Halloween is also thought to have been heavily influenced by the Christian holy days of All Saints’ Day (also known as Hallowmas, All Hallows, and Hallowtide) and All Souls’ Day. Falling on November 1st and 2nd respectively, collectively they were a time for honoring the Saints and praying for the recently departed who had yet to reach heaven. By the end of the 12th century they had become days of holy obligation across Europe and involved such traditions as ringing bells for the souls in purgatory and “souling”, the custom of baking bread or soul cakes for “all crysten [christened] souls”. It was traditionally believed that the souls of the departed wandered the earth until All Saints Day, and All Hallow’s Eve provided one last chance for the dead to gain vengeance on their enemies before moving onto the next world. To avoid being recognised by a soul, Christians would wear masques and costumes to disguise themselves, following the lighted candles set by others to guide their travel for worship the next day. Today, this practice has been perpetuated through trick-or-treating. [Wikipedia]

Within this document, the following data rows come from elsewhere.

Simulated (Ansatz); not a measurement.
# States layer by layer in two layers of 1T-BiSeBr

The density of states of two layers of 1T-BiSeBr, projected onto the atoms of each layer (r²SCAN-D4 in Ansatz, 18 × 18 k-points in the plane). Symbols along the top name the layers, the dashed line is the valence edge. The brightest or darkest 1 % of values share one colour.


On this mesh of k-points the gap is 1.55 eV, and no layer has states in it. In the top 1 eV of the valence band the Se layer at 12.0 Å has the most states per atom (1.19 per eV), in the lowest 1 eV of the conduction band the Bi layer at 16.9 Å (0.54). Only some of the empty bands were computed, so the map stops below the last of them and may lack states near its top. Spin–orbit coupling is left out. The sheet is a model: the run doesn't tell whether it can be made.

Halloween’s never been a big thing in Australia and until more recent years it wasn’t celebrated here at all. Only my youngest has ever gone trick-or-treating. A lot of people here think it’s un-Australian and object to it. In previous years I’ve seen the number of costumed kids trick-or-treating in our area steadily increasing but this year there were hardly any. The one group of older kids that did come to my door (because of my friendly little jack-o-lanterns on the front porch) said they’d had one person yell at them that it was not Australian and then slam the door in their faces! 😦 …some people can be really rude and mean-spirited!

So, having Beltane/Halloween in October and Samhain in May just separates the “real” seasonal festivals or sabbats from the commercially driven candyfest that Halloween has become.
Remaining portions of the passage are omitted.